Delhi is an international metropolis with excellent tourist spots, recreational facilities, and a history that goes back to antiquity. Delhi offers a multitude of interesting places and attractions to the visitor, so much so that it becomes difficult to decide from where to begin exploring the city. New Delhi, on the other hand, is a modern city designed by Edwin Lutyens and Herbert Baker. It is a spacious, open city that houses many government buildings and embassies, apart from places of historical interest. Delhi, Capital of India and the third largest city in India, lies at an altitude of between 700 and 1,000 feet (213 and 305 metres) and covers an area of 1,485 square kilometres. Situated on the Yamuna River (a tributary of the Ganges River) Delhi is bordered on the east by the state of Uttar Pradesh and on the north, west, and south by Haryana. It generally has been presumed that the city was named for Raja Dhilu, a king who reigned in the 1st century BC , and that the various names by which it has been known (Delhi, Dehli, Dilli, and Dhilli) have been corruptions of this name. Delhi is surrounded by a high stone wall, erected in 1638, and is approached through seven arched gateways, including the Delhi Gate in the south, the Ajmer Gate in the east, and the Kashmere Gate in the north. Within the walls is a maze of congested narrow streets, alleys, busy bazaars, and some of the nation's most spectacular Indo-Muslim architectural features.

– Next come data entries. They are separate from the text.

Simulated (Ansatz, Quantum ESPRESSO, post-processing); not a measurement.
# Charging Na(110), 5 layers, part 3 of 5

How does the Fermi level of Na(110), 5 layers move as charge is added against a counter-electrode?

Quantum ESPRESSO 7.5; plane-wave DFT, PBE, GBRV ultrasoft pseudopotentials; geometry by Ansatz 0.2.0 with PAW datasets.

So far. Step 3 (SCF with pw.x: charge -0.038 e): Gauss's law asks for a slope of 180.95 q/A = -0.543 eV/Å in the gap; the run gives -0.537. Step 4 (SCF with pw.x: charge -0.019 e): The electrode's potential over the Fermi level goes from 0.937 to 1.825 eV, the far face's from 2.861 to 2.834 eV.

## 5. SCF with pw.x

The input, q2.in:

The region has a tropical steppe climate. The general prevalence of Continental air leads to relatively dry conditions with extremely hot summers. Monthly mean temperatures range from 14.3'C in January (minimum 3'C) to 34.5'C in June (maximum 47'C) the annual mean temperature is 25.3'C (WMO, 1971). The main seasonal climatic influence is the monsoon, typically from June to October. The mean annual rainfall total is 71.5 mm. Maximum rainfall occurs in July (211. mm). The heavy rains of the monsoon act as a "scrubber". North-westerly winds usually prevail; however, in June and July south-easterly predominate. Wind speeds are typically higher in the summer and monsoon periods; in winter, calms are frequent (20 per cent of the time).
The name Delhi, first recorded in the 1st century BC, was applied to a succession of cities built on this site before the present city was founded in 1638 by the Mughal ruler Shah Jahan. The first was built in the 12th century AD by the Cahaman ruler Prithviraja. It was captured by Muslims in 1193 and became capital of a Muslim empire in India under Qutubuddin Aybak, builder of the Qutb Minar tower. Muslim control ended with the capture and destruction of Delhi in the late 14th century by the Turkish conqueror Tamerlane. Babur, founder of the Mughal dynasty in India, restored Delhi to capital status in 1526, and his son Humayun built a new city here. In 1540 it was seized and destroyed by the Afghan invader Sher Shah, and it was replaced by another new city. Akbar, the son of Humayun, recaptured Delhi but moved his capital to Agra and allowed Delhi to fall into ruins. It was rebuilt in its present form and restored as the Mughal capital by Akbar's grandson Shah Jahan in the 1600s. Delhi remained the Mughal capital until 1739, when it was conquered and looted of its treasures, including the famous Peacock Throne, by the Persian ruler Nadir Shah. About 1771, the Marathas gained control and remained in power until British forces seized the city in 1803. Delhi came under British rule after 1857, and in 1911 they decided to make it their capital. After India gained independence in 1947, Delhi became the Capital of India. Subsequently Delhi was made a Union Territory on November 1, 1956. With the 69th Constitutional amendment, Delhi got a Legislative Assembly when the National Capital Territory Act was enacted in 1991. Following state assembly elections in Delhi, Mr. Madan Lal Khurana became the first Chief Minister of Delhi.